Winning Olympic bronze in Rio allowed Ines Boubakri to realise she no longer had to prove herself to anyone.
The Tunisian had had a lifetime of doing that. But in that moment, dropping her mask to the floor and her foil to her side as she became the first African and Arab woman to win a medal in fencing, she knew every hurdle had been worth overcoming.
"You remember all that you sacrificed, how it was hard, because in fencing, we don't have this tradition," she said.
"When I started to be one of the best in the world, people were like 'oh, she's from Tunisia, how can she be one of the best ranked in the world?'.

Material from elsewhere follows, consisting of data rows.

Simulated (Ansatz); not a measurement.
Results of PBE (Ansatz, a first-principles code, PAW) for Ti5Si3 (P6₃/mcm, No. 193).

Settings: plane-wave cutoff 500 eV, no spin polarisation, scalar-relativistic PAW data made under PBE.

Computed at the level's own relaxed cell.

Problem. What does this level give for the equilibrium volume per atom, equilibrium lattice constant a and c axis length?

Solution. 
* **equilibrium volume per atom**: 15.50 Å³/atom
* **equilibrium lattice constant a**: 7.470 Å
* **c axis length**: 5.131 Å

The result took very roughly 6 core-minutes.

"When I got this medal, I said 'I don't have to prove anything'. I deserved this medal."
Boubakri is from a fencing family - her mother, Henda Zaouali, competed at the 1996 Olympics in Atlanta, while her husband, Erwann Le Pechoux, is a French Olympian. Zaouali couldn't be in Rio to watch her daughter take her place on the podium but Boubakri said she was happy because her mum "wanted that medal".
It hadn't been an easy win, though. Boubakri had battled back and knee pain in the foil bronze medal match, and was forced to fight back from a hefty deficit to defeat Russian Aida Shanayeva.
The now 32-year-old was given a "president's welcome" upon her return home to Tunisia, where she found she had a new following; followers who had realised, through Boubakri's success, that their futures could be limitless.
"It's a responsibility because there are a lot of young girls following me," Boubakri told the BBC World Service podcast On the Podium.
"I have some pressure and some responsibility because I want to show them how to get this medal, not just in sport or in other careers, to show that she can do it.
"It's not because we are Arab or from Africa that we can't, just believe in yourself, be confident and don't let people judge you. Just do what you want and believe in yourself."
Boubakri says the world changed how it viewed her. Now, she wants to help other women from similar backgrounds achieve their true potential.
"For me, it's very important that we have equality between women and men," she said.
"Unfortunately, in the Arab world, they still compare women and men, 'she cannot do this because she is a woman'.
"I want to prove that you cannot compare. Sometimes men cannot do some things that women can do. I want to stop this inequality."
She added: "I've heard a lot of girls say they don't want to do sport, or have muscles like men. When I hear this, I am shocked. I have been fencing now for more than 20 years and it's helped my body to keep fit.
"You can do whatever sport you like and you are not obliged to be at the highest level. Try lots of things and you will see what your body can do."
Tokyo will be Boubakri's fourth Olympics, and could be her last, but regardless of what happens in Japan this summer she already has her future mapped out.
Having moved to France with the support of her family at 18-years-old for better fencing opportunities, Boubakri now wants to bring those opportunities back to the next generation of the sport who need them.
"I don't know when I will stop my career, sometimes I say it will be my last Olympics in Tokyo, sometimes I say why not [carry on]?," she said.
"I have a Masters in sport psychology and I can be a PE teacher, so after my career, I dream about making an international academy.
"I'm thinking of people like me, people who don't have a big structure, big clubs, a lot of fencers to practice [with].
"So my plan, and I hope it can work, is to build an international academy for all the people who don't have big federations, they can join our academy and I can share with them how to improve in fencing, my experiences and go with them to competitions, to be their coach."